Devon Energy (NYSE:DVN) has been a leading oil production firm establishing a leadership position in the space. It benefited immensely from robust energy markets in the first half of the year, leading to record growth. Although a slowdown is expected in the upcoming quarters, oil prices can still remain high. Meanwhile, DVN continues to reward its shareholders through hefty dividends and buybacks. Hence, we are bullish on DVN stock for the foreseeable future.
Devon has a strong track record of delivering shareholder value, with a proven ability to generate cash flow and profits even in tough market environments. Its operation is concentrated in various onshore areas in the United States. Devon Energy has a strong presence in the Permian Basin, the Barnett Shale, and the Gulf Coast region. Additionally, Devon has a large portfolio of high-quality assets and a disciplined approach to capital allocation. This gives the company a major advantage over its competitors and positions it well for continued success in the future.
Despite the impressive gains this year, we believe DVN stock is still undervalued and has plenty of room to escalate. A rally to $100 per share in the long term seems plausible from here, with the firm producing significant free cash flows.
Interestingly, DVN stock has a ‘Perfect 10’ Smart Scoreindicating high potential for the stock to outperform the market, going forward.

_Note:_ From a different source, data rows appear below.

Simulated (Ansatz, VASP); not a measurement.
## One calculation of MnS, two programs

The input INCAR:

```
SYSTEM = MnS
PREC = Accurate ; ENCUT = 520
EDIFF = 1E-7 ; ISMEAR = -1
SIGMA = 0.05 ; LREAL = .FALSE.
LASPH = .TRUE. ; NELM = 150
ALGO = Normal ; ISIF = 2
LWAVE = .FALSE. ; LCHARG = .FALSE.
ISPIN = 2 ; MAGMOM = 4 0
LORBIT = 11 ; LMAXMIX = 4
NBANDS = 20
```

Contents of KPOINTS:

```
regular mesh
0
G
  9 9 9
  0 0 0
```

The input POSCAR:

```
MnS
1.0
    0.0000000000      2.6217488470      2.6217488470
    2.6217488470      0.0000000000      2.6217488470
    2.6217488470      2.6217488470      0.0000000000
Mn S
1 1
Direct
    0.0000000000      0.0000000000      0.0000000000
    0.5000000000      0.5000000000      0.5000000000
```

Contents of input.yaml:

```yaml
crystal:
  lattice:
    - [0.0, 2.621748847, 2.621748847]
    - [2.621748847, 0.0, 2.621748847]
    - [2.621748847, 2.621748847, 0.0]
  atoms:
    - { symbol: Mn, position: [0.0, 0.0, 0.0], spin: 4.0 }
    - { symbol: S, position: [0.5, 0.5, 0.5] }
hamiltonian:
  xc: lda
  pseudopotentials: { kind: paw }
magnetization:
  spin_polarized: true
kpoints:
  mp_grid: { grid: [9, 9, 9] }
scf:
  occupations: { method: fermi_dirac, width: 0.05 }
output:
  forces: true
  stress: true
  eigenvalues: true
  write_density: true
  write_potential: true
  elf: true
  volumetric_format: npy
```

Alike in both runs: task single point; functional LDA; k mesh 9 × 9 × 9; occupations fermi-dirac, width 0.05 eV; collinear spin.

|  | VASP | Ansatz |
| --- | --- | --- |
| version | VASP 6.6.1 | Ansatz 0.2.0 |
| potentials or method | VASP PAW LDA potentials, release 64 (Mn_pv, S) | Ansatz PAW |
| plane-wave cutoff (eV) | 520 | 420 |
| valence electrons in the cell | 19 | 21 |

Strong Third-Quarter Showing
Devon Energy delivered another stellar quarter despite the dividend drop, negatively impacting investor sentiment. It was a strong showing, given the pullback in oil prices. The third quarter was the seventh straight quarter in which it beat earnings estimates. Revenues improved by roughly 57% from the prior-year period, beating estimates by $618 million. Moreover, its non-GAAP earnings per share beat estimates by six cents. Although it wasn’t the triple-digit revenue bump the firm had been experiencing in the past five quarters, the results were still impressive.
Perhaps what sparked a post-earnings sell-off in its stock was its announcement of a $1.35 dividend per share, a slight decline compared to previous quarters. Nevertheless, the firm’s dividend yield is still at an incredible 8%.
Its cash flow performance is more noteworthy, considering it recently set a record of $1.5 billion in free cash flow in its most recent quarter. Its forward free cash flow yield, based on 2022 estimates, is 14%, which indicates the company’s financial prowess. Operating cash flows shot up 32% from the same period last year to $2.1 billion. The gusher of cash flows is naturally due to higher oil prices, which should continue to positively impact the firm’s bottom line.
In recent years, Devon Energy has made a concerted effort to focus on its core strengths and build a more streamlined and efficient company. As part of this process, the company has sold off non-core assets and reinvested the proceeds into high-potential areas. Devon Energy has also been an active acquirer, spending more than $2 billion in cash on bolt-on acquisitions that have further strengthened its position. We expect the company to continue to add bolt-on acquisitions and look for other opportunities to increase performance levels.
Is DVN Stock a Buy, According to Analysts?
Turning to Wall Street, DVN stock maintains a Moderate Buy consensus rating. Out of 14 total analyst ratings, eight Buys, six Holds, and zero Sell ratings were assigned over the past three months.
The average DVN price target is $82.93, implying 21.2% upside potential. Analyst price targets range from a low of $67 per share to a high of $100 per share.
The Bottom Line on DVN Stock
Devon Energy is an industry-leading oil producer with much success in recent years. The company’s earnings depend on the price of oil, which can be very volatile and difficult to predict. However, oil prices can likely sustain themselves in the next few quarters. A large part of it is because of OPEC’s production cuts, which are expected to get even deeper in the coming months. The European region is scrambling to source the majority of its energy supplies away from Russia, which is likely to come at a major cost. OPEC and its allies are likely to limit supply further amid a faltering oil market. Hence, oil prices should remain high for the foreseeable future with a weakening supply.
Given the firm’s strong earnings performance and the outlook for higher oil prices, we expect the stock to trade above the $100 per share mark in the not-so-distant future.
Devon Energy has consistently performed well and generated a significant return for investors. The company’s strong financial performance and proven track record make it a relatively safe bet for long-term growth. Given the current inflationary environment, Devon Energy looks like an attractive option.